WTO strikes 'landmark' deal to cut tariffs on IT products
Major exporters of information technology on Friday agreed to cut global tariffs on more than 200 products, in the first such deal struck by the World Trade Organization in nearly two decades.
The pact which came after three years of frequently-stalled negotiations, covers products ranging from video games to touch screens and GPS navigation systems.
In all, the 201 products covered account for roughly $1.3 trillion (1.18 trillion euros) or seven percent of annual global trade.
"Today's agreement is a landmark," WTO Director General Roberto Azevedo said in a statement, describing the accord as "the first major tariff cutting deal" at the organisation in 18 years.
The European Union Trade Commissioner Cecilia Malmstrom described the deal—which was initiated and brokered by the EU—as "a great deal for consumers, and for companies big and small".
While the full terms of the agreement will not be released until next week, the WTO said the highlights include the elimination of "the majority of tariffs" on a diverse range of products within three years.
The trade value of the IT products covered amounts to more than the "trade in automotive products—or trade in textiles, clothing, iron and steel combined," Azevedo.
While only 54 WTO member-states took part in the talks, all 161 nations that make up the organisation can benefit from the outcome, the WTO said.
The EU said an additional, "limited" number of countries is expected to confirm its participation in the deal in the coming days.
The tariff reductions are set to start in 2016, but participating countries must by the end of October submit a draft schedule spelling out their plans to meet the terms of the deal.

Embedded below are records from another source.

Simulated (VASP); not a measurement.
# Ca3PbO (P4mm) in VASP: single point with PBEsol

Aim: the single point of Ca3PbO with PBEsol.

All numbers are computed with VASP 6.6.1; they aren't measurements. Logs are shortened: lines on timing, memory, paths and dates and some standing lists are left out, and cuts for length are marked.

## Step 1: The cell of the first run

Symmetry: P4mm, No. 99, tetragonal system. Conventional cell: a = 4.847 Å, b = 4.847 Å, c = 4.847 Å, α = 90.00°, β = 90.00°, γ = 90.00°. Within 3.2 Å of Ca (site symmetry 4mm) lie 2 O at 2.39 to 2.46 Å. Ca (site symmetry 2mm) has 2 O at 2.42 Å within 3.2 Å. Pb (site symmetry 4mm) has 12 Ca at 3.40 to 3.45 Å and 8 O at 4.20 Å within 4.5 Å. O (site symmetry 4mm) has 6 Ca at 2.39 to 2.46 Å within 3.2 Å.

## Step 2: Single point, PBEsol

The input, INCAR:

The agreement is an expansion of a pact reached in 1996 by 81 WTO members, known as the Information Technology Agreement (ITA).
In 2012, member states resolved that the ITA needed to be revised because the world's most valuable IT products had been invented after 1996.
But there were considerable hurdles to striking a broader agreement, notably differences between the United States and China.
There were reports that China was fighting to exclude about 60 new product categories, including certain next-generation silicon chips.
In November 2014, President Barack Obama said in Beijing that the two sides had "reached an understanding" on moving the talks forward.
The WTO said that the deal finalised on Friday has provisions to expand the list of products covered, with changes possibly needed "to reflect future technological development."
Lower prices, more jobs
The WTO chief claimed the agreement was set to have "a huge impact" by lowering prices, creating jobs and boosting economic growth worldwide.
For the EU's Malmstrom, much of the immediate benefit was likely to be felt by smaller producers.
"This deal will cut costs for consumers and business – in particular for smaller firms, which have been hit especially hard by excessive tariffs in the past," she said.